SwissSys has the two players who finished with 5.0 split the 1st overall and Class C prize. Why do they split the 1st overall and Class C prize rather than the 1st overall and Class B prize? (Since it has the two players with 5.0 split the 1st overall and Class C prize, it gives the 4.0 2nd overall and gives the 1699 the Class B prize).
I am going to treat this as a technical programming question rather than a question about what should be done.
The program probably included the best prize available as it reached each player in the tie and started with the highest rated in the tie (1st was available when getting to the 1747 and by the time the 1591 was reached only 2nd and C were available so it pulled in C).
What should be done depends on the logic the TD used and I am not going to give a definitive answer.
Until such time as the prize distribution rules are explicitly codified for situations like this (which wouldn’t exist if the class prizes were slightly different [the greater class prize would be included] or if they were under prizes [the greater amount would be included if they were different amounts and the U1800 would be included if they were the same amount]).
The basic principle should be that 32B4 and 32B5 apply not just to individuals but to score groups and prize-eligibility subgroups within them. (And actually trying to word that in a way that doesn’t cause eyes to glaze over is not easy). The top two players are entitled to split $175, and the highest priority prizes that achieves that are the 1st and top B.
And yes, this is the fault of the organizer in setting up a flawed prize fund.
Because of the way the prize fund was set there are three possible splits that give the 2 five-pointers $87.50 each and the four-pointer $50. However you split it will require you to state your logic clearly.
I’ll bite. What’s the 3rd? If it involves somehow splitting the $75’s (which isn’t countenanced by the rules), then there are an infinite number of ways of doing that.
U/1800 and Class B are not fungible categories. A 1599 players is eligible for the former but not the latter. But IMHO it is still good idea to minimize rules confusion by not having a lot of identical dollar prizes.
If each of the prizes also has a monetary component, the choice of rankings is easy: The prize with the higher cash award is ranked higher. If monetary components of prizes are equal (e.g., 3rd place, 2nd Under 2000, and 1st Under 1800 each has a $100 monetary component along with a trophy), the rankings become more difficult.
I assume it’s so that a certain amount of money is guaranteed to go to a certain group. An A prize will go to an A player. A U2000 prize might go to a B player. It’s not because it’s simpler for prize calculations, as it isn’t.
This is why we pay organizers the big bucks - to design an equitable prize fund considering as many situations as possible.
I have seen a class prize (in this case 2300-2399) go unclaimed, because there were two prizes and just one player in the rating range. Indeed this player finished below all of the U2300 prize winners. The organizer has since transitioned to U2400 and U2300.

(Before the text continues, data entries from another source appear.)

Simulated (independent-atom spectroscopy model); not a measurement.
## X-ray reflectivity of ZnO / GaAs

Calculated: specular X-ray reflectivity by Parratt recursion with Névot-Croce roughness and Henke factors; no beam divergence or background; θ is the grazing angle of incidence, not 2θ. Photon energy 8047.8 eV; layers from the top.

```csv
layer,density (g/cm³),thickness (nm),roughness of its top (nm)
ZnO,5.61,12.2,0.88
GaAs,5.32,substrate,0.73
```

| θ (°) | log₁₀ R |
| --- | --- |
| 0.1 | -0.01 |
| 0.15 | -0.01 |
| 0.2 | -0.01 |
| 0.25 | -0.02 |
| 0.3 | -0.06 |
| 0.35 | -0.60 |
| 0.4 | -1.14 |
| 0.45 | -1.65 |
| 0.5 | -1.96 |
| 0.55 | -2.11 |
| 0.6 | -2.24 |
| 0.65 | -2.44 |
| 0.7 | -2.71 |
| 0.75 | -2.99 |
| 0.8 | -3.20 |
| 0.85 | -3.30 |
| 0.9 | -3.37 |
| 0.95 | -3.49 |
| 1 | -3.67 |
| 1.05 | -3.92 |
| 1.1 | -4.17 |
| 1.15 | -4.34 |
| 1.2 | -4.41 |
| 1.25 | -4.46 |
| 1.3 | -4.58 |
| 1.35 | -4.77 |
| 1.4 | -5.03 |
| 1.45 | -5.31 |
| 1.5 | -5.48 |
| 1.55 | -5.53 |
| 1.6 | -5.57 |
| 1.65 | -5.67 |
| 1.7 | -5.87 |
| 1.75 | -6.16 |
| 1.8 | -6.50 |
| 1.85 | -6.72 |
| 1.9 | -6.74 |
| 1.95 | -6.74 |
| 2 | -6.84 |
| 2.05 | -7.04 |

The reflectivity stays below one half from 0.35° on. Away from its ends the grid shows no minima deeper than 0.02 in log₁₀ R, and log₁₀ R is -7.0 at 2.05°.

No doubt. But it’s hard to logically explain why a player with a higher rating and a lower score should get a prize over a lower rated player with a higher score.
As chessplayers we are comfortable with the idea of handicaps; that is ways to give 1500 players a chance to win prizes at the same time as 2400 players, whether by restricting their opponents (everyone they play is required to be rated under 1800) or by reserving prizes for the supposedly less able. Most of us are far less comfortable “protecting” A players from B players.
I suspect most of us who “believe in” class prizes do a serious rethink when they see a real world example of paragraph one.
To which the answer must be “When the perceived chance of winning prizes for non-masters is so low that it limits turnout.” For example, if an organizer has an Open section and a U1800 section with only place prizes, and he realizes that none of the 1200 players in his area have showed up, he certainly will.
You’ve obviously looked at A LOT more crosstables than I have, and probably more than anyone here, but is it really all that unusual for a B player to outscore all the A players, or perhaps an E player to outscore all the D players? I guess I’d be surprised if that sort of thing doesn’t happen at least 5% of the time.
Keep in mind the crosstables show what their pre-event rating was, not the rating that was used at the tournament for pairing and prize classification purposes.
Players whose actual strength is well above their official rating (whether that’s just a result of recent improvement or ratings manipulation) do pose challenges. (I think it would be nice if the new ratings programming could keep and display the rating the TD used, but figuring out where to put it without cluttering up the crosstable or making it confusing is another challenge.)
Because their rating for pairing purposes is low compared to their actual strength, they got different pairings than if they had been, say, another 150 points higher. Whether those were stronger or weaker pairings varies based on the turnout and the round-by-round results and break points for each score group, but IMHO on average they get easier pairings than their higher rated Under/xxxx score group peers.
So is it fair for them to get the U/1800 prize when they were paired as, say, a 1500 player?
People routinely win money through (perhaps unintentional) Swiss Gambits. The money is distributed based upon points scored, not Solkoffs or competition average. So yes, if the lower rated player outscores higher rated players, I think it’s per se unreasonable that they win less money. But if the prize fund says A and not U2000, that’s life. But the organizer should be told that it’s not appreciated.